Precious and highly sought-after first edition of the famous French atlas by Nicolas Sanson (1600-1667) dedicated to America, printed for the first time in 1657 and analyzed in “En Français dans le texte” (n°98). Sabin, XVII, 76708.
It is dedicated to “Monsieur Foucquet, conseiller du Roy” Louis XIV.
The delimitations of the 15 maps have been colored at the time.
“The America Atlas is the last of the four 4to treatises that Sanson edited on his own. It was published a year after the Africa one and is, as this latter, dedicated to Fouquet because, Sanson says, 'Africa has found itself so well after the protection it received from you'. There are fifteen maps: seven for North America, and eight for South America. Only the two general maps of North and South are engraved by Abraham Peyrounin. The other maps are from another anonymous hand. As the atlases of Asia, Africa and Europe, the work was reprinted in 1662 (ed. B). Then it was altered twice. There is indeed a third edition (Ed. C), in which the maps, which date has been engraved, bear Pierre Mariette's address; the title indicates the same address, but 'at the author'. In the fourth edition (ed. D), the text has been recomposed and enlarged”.
“Important work for the ancient cartography of America: Canada, Florida, Mexico, California, Guatemala, Guyana, Amazonia, Brazil, Chile, Paraguay, etc.” (Chadenat, n°6422).
The 15 maps of the American continent contain: -L’Americque septentrionale, -Le Canada, ou Nouvelle-France, -La Floride, -Audience de Mexico, -Audience de Guadalajara, Nouveau Mexique, Californie, -Audience de Guatimala, -Les Isles Antilles, &c entre lesquelles sont les Lucayes et les Caribes, -Amerique meridionale, -Terre Ferme, Nouveau roy[au]me de Grenade, -Guiane divisée en Guiane, et Caribane, -Le Perou et le cours de la Riv[ie]re Amazone, -Le Chili Tiré de Alf[onse] de Ovalle de la C[ompagnie] de I(esus] -Le Bresil, dont la coste est possedée par les Portugais, et divisée en quatorze capitaineries. Le milieu du pays est habité par un tres grand nombre de peuples la plus part incogneus, et dont les positions sont fort incertaines, -Le Paraguay subdivisé en ses principales parties, suivant les dernieres rela[ti]ons, -Destroit de Magellan, Terre, et Isles Magellanicques.
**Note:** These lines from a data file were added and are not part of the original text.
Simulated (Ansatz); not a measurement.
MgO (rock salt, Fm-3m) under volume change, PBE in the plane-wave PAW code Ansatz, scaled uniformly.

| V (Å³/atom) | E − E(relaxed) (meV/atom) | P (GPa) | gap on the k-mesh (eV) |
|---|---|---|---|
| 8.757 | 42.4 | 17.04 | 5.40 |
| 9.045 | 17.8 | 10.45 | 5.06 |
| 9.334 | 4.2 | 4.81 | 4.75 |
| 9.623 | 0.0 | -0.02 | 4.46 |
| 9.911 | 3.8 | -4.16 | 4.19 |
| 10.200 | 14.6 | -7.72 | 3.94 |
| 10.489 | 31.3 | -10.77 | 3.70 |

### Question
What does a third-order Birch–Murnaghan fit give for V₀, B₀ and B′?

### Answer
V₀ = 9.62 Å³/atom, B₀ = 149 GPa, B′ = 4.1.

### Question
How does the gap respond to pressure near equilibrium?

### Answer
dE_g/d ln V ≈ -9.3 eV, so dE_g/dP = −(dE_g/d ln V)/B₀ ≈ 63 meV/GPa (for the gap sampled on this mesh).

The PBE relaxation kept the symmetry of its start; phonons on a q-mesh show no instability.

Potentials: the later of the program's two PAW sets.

« En Français dans le texte », Mireille Pastoureau, n°98 :
“We have seen how was created, at the end of the 16th century, the first national French atlas, the thin and incomplete Théâtre François by Maurice Bouguereau. More than fifty years passed before it was possible for a geographer and for a Parisian engravings’ editor to see through successfully the most ambitious project of a first worldwide French atlas. This atlas, entitled Cartes générales de toutes les parties du monde, was the fruit of the collaboration between a man of science and an image producer. The first was Nicolas Sanson, from d'Abbeville. His precocious vocation for the learned geography, completed on a technical level by a few years as an engineer of the fortifications in Picardie made him a relatively complete cartographer. He was noticed by a Parisian enterprising engravings editor, Melchior Tavernier, who, as his father Gabriel, had a taste for geography. Remained in touch with the powerful Flemish and Dutch maps and atlases editors of whom he sold the impressions in Paris, Tavernier was also looking for French authors able to compete with them and to realize for him original maps. The collaboration between N. Sanson and M. Tavernier lasted from around 1632 to 1644, when Tavernier stopped his commercial activities and sold his trade to Pierre Ier Mariette. The latter was an already well-established engraving editor, but less specialized in geography than Tavernier. […] Realizing an atlas offered huge perks: consecration for the cartographer who rose to the level of the greatest ones and ensured himself to be in most libraries; fruitful profit for the editor who sold more quantities of merchandises at the time. Besides let’s not forget the intellectual advantage of a company that offered to the French people a representation of the world made just for him; better than any other, it reflected him particular interests, as military as diplomatic, commercial and missionary, and it directly answered to his geographical and historical questions of the moment.”
Nicolas I Sanson edited alone the 4to atlases of the four continents: Europe, which is his son Nicolas II’s work, in 1647, Asia in 1652, Africa in 1656 and America in 1657. These atlases were broadcast thanks to the foreign editions they were the object of and that gathered the four works under the general title of Description de tout l’univers.
These atlases, and in particular the one dedicated to America, remained “for almost half a century the ‘image of the world’ French society had. On this account, and because of its pioneering character, it deserved to figure here.” (Mireille Pastoureau, En Français dans le texte).
A precious copy of this first “sought-after” edition (Leclerc 526).